The core issue is the failure of these exchanges to register as Virtual Asset Service Providers (VASPs) with the BSP, a mandatory requirement for legal operation. This crackdown continues a pattern of stricter enforcement that began in 2024 with the blocking of the world's largest exchange, Binance. The Philippines Securities and Exchange Commission (SEC) has also recently identified other unlicensed exchanges, including OKX, Bybit, and KuCoin.
For users in the Philippines, the immediate effect is the inability to access the websites or apps of these 50 blocked platforms through local internet providers. Regulators emphasize that the action aims to protect consumers, ensure financial stability, and prevent illegal activities like money laundering by enforcing compliance with anti-money laundering (AML) and know-your-customer (KYC) rules.

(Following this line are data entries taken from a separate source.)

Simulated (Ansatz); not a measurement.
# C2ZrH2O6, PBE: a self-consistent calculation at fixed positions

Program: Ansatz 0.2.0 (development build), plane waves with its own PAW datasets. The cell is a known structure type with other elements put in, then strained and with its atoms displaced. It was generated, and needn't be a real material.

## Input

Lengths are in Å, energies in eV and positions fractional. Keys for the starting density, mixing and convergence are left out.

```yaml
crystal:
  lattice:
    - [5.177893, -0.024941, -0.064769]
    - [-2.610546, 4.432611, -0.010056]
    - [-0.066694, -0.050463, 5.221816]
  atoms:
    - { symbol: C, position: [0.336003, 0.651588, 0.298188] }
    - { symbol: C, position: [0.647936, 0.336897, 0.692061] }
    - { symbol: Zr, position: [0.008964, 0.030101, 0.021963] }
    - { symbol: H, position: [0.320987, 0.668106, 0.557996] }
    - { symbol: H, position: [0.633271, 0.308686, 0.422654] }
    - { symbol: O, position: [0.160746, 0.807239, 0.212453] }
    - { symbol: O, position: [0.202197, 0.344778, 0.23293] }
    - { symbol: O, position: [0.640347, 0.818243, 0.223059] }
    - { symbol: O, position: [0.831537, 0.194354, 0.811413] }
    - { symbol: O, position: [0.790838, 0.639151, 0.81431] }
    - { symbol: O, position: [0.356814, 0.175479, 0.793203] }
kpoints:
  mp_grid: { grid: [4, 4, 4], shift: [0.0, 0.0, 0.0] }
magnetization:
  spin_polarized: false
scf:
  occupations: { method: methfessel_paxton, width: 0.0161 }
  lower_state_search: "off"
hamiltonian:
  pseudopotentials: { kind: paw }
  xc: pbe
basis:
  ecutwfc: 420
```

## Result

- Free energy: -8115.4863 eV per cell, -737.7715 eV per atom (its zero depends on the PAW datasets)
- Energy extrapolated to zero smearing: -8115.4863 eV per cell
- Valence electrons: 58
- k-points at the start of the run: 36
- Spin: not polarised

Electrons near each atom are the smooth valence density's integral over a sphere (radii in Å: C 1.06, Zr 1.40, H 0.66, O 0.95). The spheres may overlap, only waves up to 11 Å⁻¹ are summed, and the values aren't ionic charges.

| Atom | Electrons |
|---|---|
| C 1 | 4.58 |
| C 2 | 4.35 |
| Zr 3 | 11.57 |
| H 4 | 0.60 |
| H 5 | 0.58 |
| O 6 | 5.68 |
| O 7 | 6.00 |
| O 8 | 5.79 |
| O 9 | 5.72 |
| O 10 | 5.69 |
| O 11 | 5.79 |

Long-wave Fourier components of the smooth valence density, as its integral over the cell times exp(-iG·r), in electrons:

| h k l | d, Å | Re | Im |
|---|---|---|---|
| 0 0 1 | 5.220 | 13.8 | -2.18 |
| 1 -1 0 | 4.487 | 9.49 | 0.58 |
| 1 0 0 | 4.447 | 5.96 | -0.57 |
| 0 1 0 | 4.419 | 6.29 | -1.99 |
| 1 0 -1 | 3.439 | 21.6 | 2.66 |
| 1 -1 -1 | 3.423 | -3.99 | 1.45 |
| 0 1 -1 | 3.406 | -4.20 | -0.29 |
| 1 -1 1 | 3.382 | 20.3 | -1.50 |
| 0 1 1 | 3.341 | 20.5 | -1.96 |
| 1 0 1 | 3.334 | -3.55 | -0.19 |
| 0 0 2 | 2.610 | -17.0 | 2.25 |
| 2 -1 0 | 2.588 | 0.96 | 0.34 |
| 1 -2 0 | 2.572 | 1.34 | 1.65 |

While creating short-term disruption and reduced choice for investors, the government's stated long-term goal is a safer and more transparent cryptocurrency market. The door remains open for global exchanges to formally register, a process that involves submitting detailed applications, implementing robust compliance systems, and agreeing to ongoing BSP supervision.
Amid the crackdown on unlicensed operators, compliant companies are rolling out services. Regulated exchange PDAX partnered with payroll provider Toku in November to enable salary payments in stablecoins, and digital bank GoTyme launched crypto services in December through a partnership with US fintech firm Alpaca.